It would be important to define "young people", lots of people play quite young characters and may have the vision. Hmm, its been a long time since I have seen character age have any bearing on a campaign.

Gandalf, depending on how much you want to develop this you might want to start a thread on the Project Workshop forum.
 

squeen

8, 8, I forget what is for
I like the hook of young, disturbed children running away from home and telling the party: "That's not my mother and father!"
Also, there needs to be a way to penetrate the disguise that the party can discover/recover.

Beoric is correct. The cult needs to have some sort of public image. Something that appeals...maybe even to the party. But what?

Join our cult and we equip you with magic items at 1st level to help fight evil?

EDIT: They are not scary --- they a TOO good. First contact is via a "super awesome" rival NPC party?
 

squeen

8, 8, I forget what is for
Oooh...here's a hook: Join our cult FREE level training and equipment!

You wouldn't even have to push it in the party's face. Just let them know it's avaialible, drop a few tantalizing hints, show off a few successful rival NPC parties.

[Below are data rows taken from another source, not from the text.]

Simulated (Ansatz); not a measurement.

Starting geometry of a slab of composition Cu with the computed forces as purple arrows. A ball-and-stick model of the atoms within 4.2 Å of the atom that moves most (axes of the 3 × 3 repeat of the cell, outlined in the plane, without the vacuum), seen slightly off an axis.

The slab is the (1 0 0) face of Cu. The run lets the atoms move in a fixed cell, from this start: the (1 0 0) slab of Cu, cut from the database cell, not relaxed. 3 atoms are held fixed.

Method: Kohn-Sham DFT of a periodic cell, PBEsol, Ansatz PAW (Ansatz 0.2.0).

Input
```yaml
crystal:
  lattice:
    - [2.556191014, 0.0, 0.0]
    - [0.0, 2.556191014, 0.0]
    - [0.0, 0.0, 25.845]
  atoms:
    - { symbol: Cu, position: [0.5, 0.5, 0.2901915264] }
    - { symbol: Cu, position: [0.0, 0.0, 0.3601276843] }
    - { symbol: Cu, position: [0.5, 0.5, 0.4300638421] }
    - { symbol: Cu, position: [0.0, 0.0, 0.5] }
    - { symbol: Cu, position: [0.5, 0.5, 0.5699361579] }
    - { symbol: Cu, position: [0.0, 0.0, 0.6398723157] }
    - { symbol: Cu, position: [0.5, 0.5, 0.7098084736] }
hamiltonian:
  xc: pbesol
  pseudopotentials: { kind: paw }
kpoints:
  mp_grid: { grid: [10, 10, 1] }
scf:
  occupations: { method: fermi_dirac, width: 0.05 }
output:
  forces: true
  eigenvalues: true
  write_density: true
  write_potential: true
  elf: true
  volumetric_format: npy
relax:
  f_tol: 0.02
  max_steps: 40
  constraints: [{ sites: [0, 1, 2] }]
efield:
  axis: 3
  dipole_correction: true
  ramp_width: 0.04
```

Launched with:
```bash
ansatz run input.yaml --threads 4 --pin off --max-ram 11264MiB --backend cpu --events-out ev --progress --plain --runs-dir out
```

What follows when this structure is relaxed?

If they "bite", let them enter the cult slowly --- run a few errands, etc. A small fetch quest or two that feel just a little bit "off".
There's only a few body snatchers right now. They can't replace everyone. So they are picky about who gets replaced until more snatchers arrive ("soon"...). Until then, there use wealth and pawns to set the stage --- replacing only key figures.

Of course they eat people.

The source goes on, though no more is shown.